Next Obstacle Is Profits as Surging Global Stocks Erase Lossby and
Analysts call for profit drops in Europe, 2.5% growth in U.S.
Global equities remain about 9% below their May record
It took just two months for global equities to erase their worst start to a year. Keeping the rebound going is unlikely to be as easy.
Shares tracked by the MSCI All-Country World Index have rallied 14 percent since February, a stretch that included the longest run of weekly gains in two years, and pulled back to even Wednesday with the biggest surge in a month. Gains are coming as investors claw their way through concerns ranging from slowing global growth to the worst U.S. earnings season since the financial crisis.

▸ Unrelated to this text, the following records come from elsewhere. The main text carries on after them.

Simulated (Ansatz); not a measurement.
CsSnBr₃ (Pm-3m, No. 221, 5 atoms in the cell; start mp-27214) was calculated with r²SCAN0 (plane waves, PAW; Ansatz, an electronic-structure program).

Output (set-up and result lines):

Skepticism is visible even among normally bullish U.S. equity strategists, who after more than $6.5 trillion was added back to the value of global stocks are predicting only about 3.3 percent upside in American shares for the rest of the year. Globally, economists are forecasting the slowest expansion in gross domestic product since just after the financial crisis -- a hazard with stock valuation peeking above historical averages.
“Nobody can really tell you where growth will come from,” said Francois Savary, chief investment officer at Prime Partners in Geneva. “We can’t really ignore the fact that we’ve gotten that rebound, valuations are quite high again. But if profits don’t recover, then equities won’t have much of a support. The glass is definitely half empty.”
After sliding 4.3 percent last year to end at 399.36, the MSCI All-Country World Index lost another 12 percent through the first six weeks of 2016, bottoming on Feb. 11 at 353.35 as concerns grew about China’s currency devaluation, the collapse in oil and negative interest rates in Europe and Japan. It rose 0.3 percent at 9:46 a.m. in New York.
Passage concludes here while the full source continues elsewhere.